Lands' End posts $3M profit in 2Q
August 13, 2001,
Boosting sales in its core apparel and home fashions catalogs, and at the same time cutting costs, direct-mailer Lands' End Inc. posted a $3.0 million second-quarter profit, recovering from a $1.9 million year-ago loss and easily beating Wall Street expectations.
Breaking sales out by segment, Lands' End reported that sales in core apparel catalogs increased by 6 percent; sales of Kids and Coming Home moved up in the mid-single-digits, while the entire specialty segment inched up just 1 percent; and international sales fell off by 7 percent, mostly due to the effect of the strong dollar against weaker foreign currencies. Internet sales grew by almost a third, rising by 32 percent, to $51 million from $39 million last year.

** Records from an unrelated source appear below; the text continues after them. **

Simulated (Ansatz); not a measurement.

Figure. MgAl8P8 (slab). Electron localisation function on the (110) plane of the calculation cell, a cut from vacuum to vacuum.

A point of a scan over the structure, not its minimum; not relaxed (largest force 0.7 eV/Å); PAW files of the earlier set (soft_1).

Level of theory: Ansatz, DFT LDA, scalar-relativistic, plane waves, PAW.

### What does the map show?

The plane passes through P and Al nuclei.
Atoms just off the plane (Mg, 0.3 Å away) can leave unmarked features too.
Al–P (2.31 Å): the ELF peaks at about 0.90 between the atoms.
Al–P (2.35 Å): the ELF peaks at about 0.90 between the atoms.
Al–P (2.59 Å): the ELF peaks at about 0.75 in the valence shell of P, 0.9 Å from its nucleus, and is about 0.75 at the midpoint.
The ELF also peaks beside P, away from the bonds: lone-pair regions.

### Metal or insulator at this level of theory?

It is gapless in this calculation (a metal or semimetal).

Boosting the bottom line, in addition to stronger sales, the company reduced its overhead costs by 300 basis points, to 45.5 percent of sales from 48.5 percent the prior year. Measured in absolute dollars, costs were whittled down by 3.5 percent, to $119.7 million from $124.0 million, a cash savings of $4.3 million.
Lower costs, the company said, were "due to a significant reduction in national TV advertising expenses, partially offset by an increase in magazine advertising, bringing our overall advertising spending more in line with recent historical levels. Additionally, stronger customer response resulted in increased productivity per catalog page, resulting in relatively lower catalog costs. These improvements were partially offset by higher bonus and profit-sharing expenses, due to improved profitability."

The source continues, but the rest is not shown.